Here are a few considerations. One, you might think about the distinction between work (operare) and labor (laborare). I think you have so far considered only the one. What if a golem wanted to work instead of labor? What about a human who wanted to labor? Or one who wanted to "free" the golems by inventing machines? Or magic, I suppose. As someone on the thread said, sailing along smoothly rarely makes for good story. You either need a storm or a mutiny.

Which flavor of communism did you have in mind? So far the discussion has spoken as if there was only one kind. The variations, especially the pre-WWI kinds, might spark some ideas.

One problem with starting with communism explicitly (rather than, say, a society in which others do all the labor, and there's no formal government) is that it is a political form that existed specifically as a critique of capitalism. But you could make that into a story, if you have a capitalist society to play off against.

You wondered why no one has used communism in fantasy. I'd say it's because communism is antithetical to fantasy. There's no need for magic or fantastic creatures. When you described the golems I immediately thought of RUR, by Karel Capek. But that's SF, at least by modern definitions.

But maybe there's room. I can envision a specific non-human race being communist in form. They wouldn't be the center, but they could provide some interesting backdrop.

OK, now I'm just sort of randomly typing. Time to stop. The real feedback is the same as always: write it!
 

Gryphos

Auror
While punishment was part of my question, I was thinking more along the lines of how those criminals are apprehended. A police force seems like it would need a state to control and coordinate it.

Ah, well you're right, there wouldn't be any official police force. Also, there wouldn't be any concept of a 'criminal', as that word implies a set of laws which one can disobey. If a community discovers that an individual has committed a morally wrong act (murder, rape, etc.) they decide how to handle the situation, at every level. Same with the investigation of a 'crime'.

Of course, how often these kinds of decisions would have to take place is interesting to consider. Some argue that an abundant society such as this would transcend (internal) human conflict. While that might not be 100% true, it does sound like a logical assumption to me that in a world without money, jobs and social inequality, there would be less stuff to fight about.
 

Gryphos

Auror
skip.knox said:
Here are a few considerations. One, you might think about the distinction between work (operare) and labor (laborare). I think you have so far considered only the one. What if a golem wanted to work instead of labor? What about a human who wanted to labor? Or one who wanted to "free" the golems by inventing machines? Or magic, I suppose. As someone on the thread said, sailing along smoothly rarely makes for good story. You either need a storm or a mutiny.
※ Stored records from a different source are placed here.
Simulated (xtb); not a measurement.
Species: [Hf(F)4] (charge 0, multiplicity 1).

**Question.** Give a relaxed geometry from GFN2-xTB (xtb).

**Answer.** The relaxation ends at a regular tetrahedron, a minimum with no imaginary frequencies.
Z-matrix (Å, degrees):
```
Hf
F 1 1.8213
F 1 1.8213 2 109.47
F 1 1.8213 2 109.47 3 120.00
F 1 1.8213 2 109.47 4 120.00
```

Golems don't 'want' anything. In this world they're basically just machines programmed to do certain things, not sentient creatures. If a human wanted to labor alongside the golems, they absolutely could. Nothing would stop them. As for conflict, as I said I'm thinking of an external source of conflict, a grand adventure kind of thing. See, the story won't be focused on this communist society, it'll just form the backdrop of the story.

Which flavor of communism did you have in mind? So far the discussion has spoken as if there was only one kind. The variations, especially the pre-WWI kinds, might spark some ideas.

I'm going with the version Marx originally envisioned as the ultimate goal of humanity.

One problem with starting with communism explicitly (rather than, say, a society in which others do all the labor, and there's no formal government) is that it is a political form that existed specifically as a critique of capitalism. But you could make that into a story, if you have a capitalist society to play off against.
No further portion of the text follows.